On June 16th, following the previous trading day Monday (June 15th), international gold opened higher and strengthened, forming an inverted hammer candlestick to close in positive territory. This was driven by news of a US-Iran memorandum of understanding to end hostilities, with a text expected to be signed on Friday, which would lead to the reopening of the Strait of Hormuz. This prompted the higher open and strength, although a subsequent pullback occurred due to profit-taking against resistance and Israel's firm stance against troop withdrawal.
This also hints at expectations for a corrective pullback to fill the gap within the week. Resistance will be watched at the middle Bollinger Band and the 200-day moving average, while support will be monitored for renewed bullish opportunities after the gap is filled.
In terms of specific price action, gold opened the Asian session over $60 higher at $4,275.60 per ounce, initially hitting an intraday low of $4,259.98 before rebounding. The rally extended into the US session around 10 PM, recording an intraday high of $4,369.18, where it encountered resistance and pulled back. It closed the session at $4,308.89. Compared to last Friday's close of $4,213.70, the daily range was $155.48, with a gain of $95.19 or 2.26%.

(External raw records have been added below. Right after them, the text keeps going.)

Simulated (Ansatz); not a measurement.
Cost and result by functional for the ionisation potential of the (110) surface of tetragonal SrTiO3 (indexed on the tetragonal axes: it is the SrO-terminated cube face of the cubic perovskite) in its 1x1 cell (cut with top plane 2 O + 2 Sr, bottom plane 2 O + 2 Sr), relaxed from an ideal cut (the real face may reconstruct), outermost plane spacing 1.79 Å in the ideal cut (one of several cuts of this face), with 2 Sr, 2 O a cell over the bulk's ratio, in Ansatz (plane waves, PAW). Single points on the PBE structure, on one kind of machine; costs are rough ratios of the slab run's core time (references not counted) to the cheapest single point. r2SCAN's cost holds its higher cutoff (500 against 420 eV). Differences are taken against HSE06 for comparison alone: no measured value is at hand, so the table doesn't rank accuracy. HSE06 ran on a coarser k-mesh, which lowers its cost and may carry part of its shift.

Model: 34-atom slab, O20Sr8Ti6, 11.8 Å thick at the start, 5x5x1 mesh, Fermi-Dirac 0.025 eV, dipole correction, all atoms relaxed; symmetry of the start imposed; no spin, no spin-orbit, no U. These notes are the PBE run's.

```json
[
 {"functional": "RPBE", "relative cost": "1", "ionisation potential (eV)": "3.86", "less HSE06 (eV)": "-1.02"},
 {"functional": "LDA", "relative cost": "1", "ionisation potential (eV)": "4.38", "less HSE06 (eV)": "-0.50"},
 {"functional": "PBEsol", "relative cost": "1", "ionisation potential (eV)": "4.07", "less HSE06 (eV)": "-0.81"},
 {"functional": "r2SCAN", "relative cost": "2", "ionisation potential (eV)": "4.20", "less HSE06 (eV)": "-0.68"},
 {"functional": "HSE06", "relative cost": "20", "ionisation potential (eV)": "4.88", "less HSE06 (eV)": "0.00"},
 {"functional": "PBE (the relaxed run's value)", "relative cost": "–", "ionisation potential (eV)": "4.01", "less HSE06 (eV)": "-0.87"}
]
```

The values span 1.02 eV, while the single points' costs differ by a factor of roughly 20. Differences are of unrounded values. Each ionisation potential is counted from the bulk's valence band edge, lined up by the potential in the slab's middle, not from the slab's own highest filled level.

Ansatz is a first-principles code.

Looking ahead to Tuesday, June 16th, international gold opened with initial strength, supported by buying interest. However, intraday oil prices, while maintaining low levels, show signs of stabilizing with a potential rebound bias. The US Dollar Index is also expected to extend its recovery momentum from yesterday, which could dampen gold's rebound strength. Intraday attention will be on whether the dollar can break through the resistance of the 10-day moving average.
Overall, while oil prices may be bottoming or rebounding in the short term, and the US Dollar Index is anticipated to have rebound needs, these factors are likely to limit gold's upward momentum, favoring a corrective move to fill the gap. However, the short-term trend for oil remains weak, with a medium-term outlook within a wide consolidation range and no clear long-term bullish drivers. Consequently, inflationary pressures are expected to ease, and the dollar's longer-term prospects also appear weak. Therefore, for gold, after filling the gap or upon any renewed decline, it may still present an opportunity to enter long positions.
On the fundamental front, Israel remains unconstrained by clauses related to Lebanon and has firmly stated it will not withdraw troops. Former US President Trump indicated he may or may not attend the agreement signing on the 19th. Even if signed, a 60-day negotiation period on nuclear issues would follow. Iran's Deputy Foreign Minister, Abbas Araghchi, also stated that the memorandum does not imply trust in the "enemy," and final agreement negotiations will occur within 60 days, with Iran prepared to take its own measures if the other side violates the terms. Thus, until a final outcome is settled, gold's strength is still viewed primarily as a phase of corrective rebound.
Nevertheless, although peace talks carry risks of reversal, the final outcome still leans towards an agreement. Furthermore, Trump stated the strait would fully reopen on Friday. Iranian media reported that the US has begun lifting its maritime blockade, with several Iranian vessels passing smoothly through the previously blocked area. Even if a signing does not occur on Friday, subsequent market action would likely involve consolidation and adjustment, which could also present entry opportunities for a one-to-two-year bullish view.
Technically, on the monthly chart, although gold has rebounded, it has not yet clearly formed a hammer candlestick nor reclaimed the $4,500 level. Overall, it continues to trade below the resistance of the 5- and 10-month moving averages and the ascending trendline. The accompanying indicator, the Stochastic Oscillator, maintains a bearish signal, and the MACD is poised to form a bearish crossover, indicating bears still hold the advantage. This suggests potential for a decline towards the monthly Bollinger Band middle support around $3,800, or even the 30-month moving average support near $3,300.
Therefore, before a rebound and close above $4,500, there remains an expectation for further downward adjustment.
On the weekly chart, last week's price action formed a bottoming and rebounding bullish pattern. Compared to the two previous similar instances, this suggests the potential for a phased rebound over the coming weeks, with targets at $4,500 or $4,700. However, it currently faces resistance from a trendline pressure; a break above this resistance is needed for further strength. If prices fall again and close below the support of the 60-week moving average, a further decline towards $3,800 or $3,600 could follow.
On the daily chart, gold is currently in a rebound phase, but Monday's gap higher is expected to be filled. Upside also faces strong pressure from the 200-day and 60-day moving averages, keeping the broader trend outlook weak. However, short-term bearish momentum has weakened, and the bias for the week leans more towards consolidation or strength. Support is watched at the short-term 5- and 10-day moving averages for potential long entries, while resistance at the middle Bollinger Band and the 200-day moving average could be considered for shorts.
Intraday specific real-time trading guidance should be based on actual account information.
Preliminary intraday operational reference points are as follows; specific entry and exit points should follow actual account notifications:
Gold: Support watched near $4,290 or $4,220; Resistance watched near $4,395 or $4,435.
Silver: Support watched near $69.00 or $68.00; Resistance watched near $71.70 or $73.25.